- By Deborah Godfrey
I’ve been a gardener for as long as I can remember. My dad always had a plot wherever we lived in Camarillo. The height of my learning was when I was 10 and we moved to an acre in Santa Rosa Valley. My dad bought a rototiller and a good 1/8 acre of our land was tilled, plotted, planted, nurtured and picked by the two of us. Twenty years later, and gardening is still a family value for me, something I treasure and enjoy. AND, I still have the old Troy-Bilt rototiller from 1975!Gardening with children is a great way to teach about life. As I began to write this article, I asked my then-12 year old daughter, Briana, what she has learned from our family gardening. She said, “Cooperation, teamwork, being responsible, that we don’t have to eat poisoned food (we are organic) and about taking care of the earth through composting and recycling.” WOW! Quite a list, I am impressed. I would also add sanity, prosperity and understanding the cycles of life and death. Here is how we all have learned these basic values through gardening together:

Cooperation & Teamwork – Children have a natural ability to work as team. Siblings in particular, do not need to be taught this; we need only allow it to occur. Provide a fun and purposeful environment and watch them work together! I do the tilling, and show the kids how much space they have. They then sit down and figure out what they want to plant and where. I have them write things down, make lists and draw pictures of how it will look. We take a trip to Green Thumb and they buy what they need. Back in the garden, I help them plant and everyone feels proud of hard work accomplished.

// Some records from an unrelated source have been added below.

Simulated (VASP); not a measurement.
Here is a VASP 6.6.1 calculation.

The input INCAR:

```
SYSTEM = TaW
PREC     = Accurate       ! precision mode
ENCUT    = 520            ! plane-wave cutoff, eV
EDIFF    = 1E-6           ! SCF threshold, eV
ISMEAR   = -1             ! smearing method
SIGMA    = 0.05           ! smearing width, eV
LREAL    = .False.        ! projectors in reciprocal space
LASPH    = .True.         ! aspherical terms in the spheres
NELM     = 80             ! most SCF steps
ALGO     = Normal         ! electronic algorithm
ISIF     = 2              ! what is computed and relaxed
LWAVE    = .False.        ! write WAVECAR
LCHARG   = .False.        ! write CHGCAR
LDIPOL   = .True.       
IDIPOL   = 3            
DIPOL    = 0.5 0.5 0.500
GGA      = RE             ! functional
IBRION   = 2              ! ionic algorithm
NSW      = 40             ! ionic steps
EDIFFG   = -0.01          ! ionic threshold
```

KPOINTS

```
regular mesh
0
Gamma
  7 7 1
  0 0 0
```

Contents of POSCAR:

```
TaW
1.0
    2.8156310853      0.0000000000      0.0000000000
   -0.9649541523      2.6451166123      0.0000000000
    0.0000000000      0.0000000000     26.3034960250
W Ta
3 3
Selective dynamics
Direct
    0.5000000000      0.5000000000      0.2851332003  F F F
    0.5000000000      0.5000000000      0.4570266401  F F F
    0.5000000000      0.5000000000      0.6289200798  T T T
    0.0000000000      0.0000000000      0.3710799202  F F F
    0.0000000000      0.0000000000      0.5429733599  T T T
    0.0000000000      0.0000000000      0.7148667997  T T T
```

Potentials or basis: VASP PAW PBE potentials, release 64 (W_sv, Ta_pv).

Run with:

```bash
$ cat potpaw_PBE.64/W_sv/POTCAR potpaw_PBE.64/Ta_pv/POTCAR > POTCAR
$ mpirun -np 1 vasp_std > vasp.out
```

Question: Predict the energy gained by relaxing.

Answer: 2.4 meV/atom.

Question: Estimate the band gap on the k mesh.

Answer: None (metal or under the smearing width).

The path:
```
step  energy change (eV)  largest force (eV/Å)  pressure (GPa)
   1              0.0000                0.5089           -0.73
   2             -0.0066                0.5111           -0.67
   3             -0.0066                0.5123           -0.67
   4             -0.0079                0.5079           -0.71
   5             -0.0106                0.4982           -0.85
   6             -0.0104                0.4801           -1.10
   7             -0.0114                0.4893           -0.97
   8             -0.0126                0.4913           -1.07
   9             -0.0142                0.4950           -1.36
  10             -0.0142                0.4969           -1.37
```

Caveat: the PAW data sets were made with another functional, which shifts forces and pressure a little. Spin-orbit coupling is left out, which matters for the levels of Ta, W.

Responsibility – Once the garden is planted, it must be cared for, weeded, fed and watered. The more involved the children are in the set up process, the more pride of ownership they have in their work. This inspires them to be responsible in caring for the plants.

Healthy Living & Environmentally Concerned – Now, more than ever, our children are exposed to the controversy over environmental hazards such as the use of pesticides. Organic gardening allows children to see the benefits, as well as the drawbacks of gardening without chemicals. On the one hand, we know our veggies are safe and will not poison our bodies. On the other hand, we sometimes get “little friends” that we hadn’t expected in our artichokes! Maintaining a pest free garden without chemicals is a tough job. Fortunately, the kids, and especially my son, are more than willing to help me pick the creepy crawlies off the plants when necessary. The kids also planted Marigolds around parts of our garden when they learned in school they help deter some pests.

Do you fight with kids to get them to eat their greens? No problem here, the kids stuff themselves on peas and beans, fresh and raw from the garden! They love fresh carrots (forget it if I buy them!), melons, corn and strawberries.

When Michelle was 15 months old, she picked a tomato and ate it like an apple! It just seems to taste better when you have grown it yourself.

Sanity – Mostly mine! I have found gardening to be a great way to take a time out when our family is stressing. It is also a great way to redirect some of that boundless energy with the children that tends to get out of control if contained in the house.

Prosperity – Last summer, my children decided at a family meeting that they wanted to have “Chuckie Cheese Night” once a week. I told them that was a great idea and that they needed to figure out a way to create the money as I was not willing to fund it at 100%. So they came up with the idea of selling vegetables from the garden. A wooden stand was constructed by my significant other, Chris. He is always a supporter of the children’s creative ideas. The kids painted it with vegetable pictures and a large “Garden Goods for Sale” sign. They set up shop and are they prosperous! One afternoon, they made $22 in 2 hours, mostly from artichokes! From this experience, they have learned they can create the money to get what they want in life. Instead of telling them, “I can’t afford it” when they ask for something, I say, “How many vegetables could you sell to create the money for that?”

Cycles of Life and Growth – Watching a garden grow with children is a unique experience in observing the way life works. By taking the opportunity to use analogy and metaphor through the crops growing in the garden, the children and I have had conversations about birth, growth, and death. We plant, care for and harvest our vegetables and then pull up the plants and take them to the compost pile. When we lose a pet, we return it to the earth in the garden with a little ceremony, celebrating their brief time in our lives. The children see how all life is a cycle of growing, usefulness and return to mother earth.